Part of the debate – in the Senedd at 3:23 pm on 15 February 2017.
Thank you to the committee Chair for setting out the committee’s concerns in a very clear manner. You will have noted that there are many concerns raised by the committee. I’m going to focus on two aspects of the equality committee’s report and the Welsh Government’s response to that report: I want to look at the delivery plan and the role of education.
In recommendation 8, our committee called for clarity on the legal status of the delivery plan, and for dates for the publication of that plan. This was because we are determined that the delivery plan must be one that is legally enforceable or its value, without that, is severely reduced. Without a publication date, there could be inconsistency as local strategies are developed and as local services are commissioned. In responding to the committee, the Welsh Government accepts the recommendations, but then contradicts itself, in a way, saying that the legal status and timetable for publication will be considered by the task and finish group, which met for the first time this month. Now, that doesn’t sound like an issue that has been given urgent attention. Once again, we see the Welsh Government far too slow in delivering in this area. There’s no mention of our concerns about the timetables, the inconsistencies, or whether the plan can be implemented and delivered once those services have been commissioned.

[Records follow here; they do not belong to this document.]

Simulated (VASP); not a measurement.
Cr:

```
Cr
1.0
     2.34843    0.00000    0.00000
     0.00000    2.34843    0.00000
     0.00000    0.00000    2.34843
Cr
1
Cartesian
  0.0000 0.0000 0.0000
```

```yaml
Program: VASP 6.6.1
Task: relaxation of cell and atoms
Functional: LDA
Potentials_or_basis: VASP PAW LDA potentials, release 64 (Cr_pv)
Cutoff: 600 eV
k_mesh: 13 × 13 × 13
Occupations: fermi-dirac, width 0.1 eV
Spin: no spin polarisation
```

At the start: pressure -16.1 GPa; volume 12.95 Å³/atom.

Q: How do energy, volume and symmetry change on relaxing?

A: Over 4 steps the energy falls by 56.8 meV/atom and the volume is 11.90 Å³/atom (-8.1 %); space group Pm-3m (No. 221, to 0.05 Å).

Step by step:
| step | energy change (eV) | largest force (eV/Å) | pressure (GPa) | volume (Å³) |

I’m also concerned about the development of healthy relationship education in our schools. This is a preventative measure that is crucial in order to ensure that our young people grow up confident in how to deal with situations of abuse and to identify abuse in the very first place. The original White Paper for the legislation included healthy relationship education on a mandatory basis, and there is very robust evidence for delivering this as part of the curriculum. I accept that it may be part of the curriculum for the future, as the Cabinet Secretary for Education has mentioned, but what about the here and now? What about next September? We know that very young students do suffer gender inequality and stereotyping in school, which can have an effect on the quality of their education and their relationships with fellow pupils and students. Identifying unhealthy relationships is crucial. There’s been some debate in this place on this issue and, ultimately, the Government included new duties for local authorities, namely that they would have to report on how they were dealing with the issue in education.
But, our committee heard that there was no timetable for delivering this duty. So, we made a recommendation that the Welsh Government should implement regulations in terms of the publication of information by local authorities on the purposes of the Act. Our recommendation was that local authorities should start to introduce their reports and that the Welsh Government should ask them to do that at the beginning of the 2017-18 academic year, which is next September. Unfortunately, the response is utterly inadequate. What the Government say is that there may be an opportunity to gather data about what’s happening in terms of healthy relationships in our schools, which is a long way from what the committee recommended. That’s to say, in some specific schools, it may be possible to look at what’s happening through the medium of the work that Women’s Aid and others are carrying out in those schools, but that will be very limited indeed—it’ll be patchy rather than providing the consistency that we need.
There is a broader point here. The committee report notes serious problems with delivery and the pace of delivery. Indeed, sluggishness is the adjective that comes to mind in terms of that delivery, and, once again, we do need to move with pace before people start to see that this is an Act that, in reality, doesn’t have teeth in terms of implementation and making the real difference that we need to see.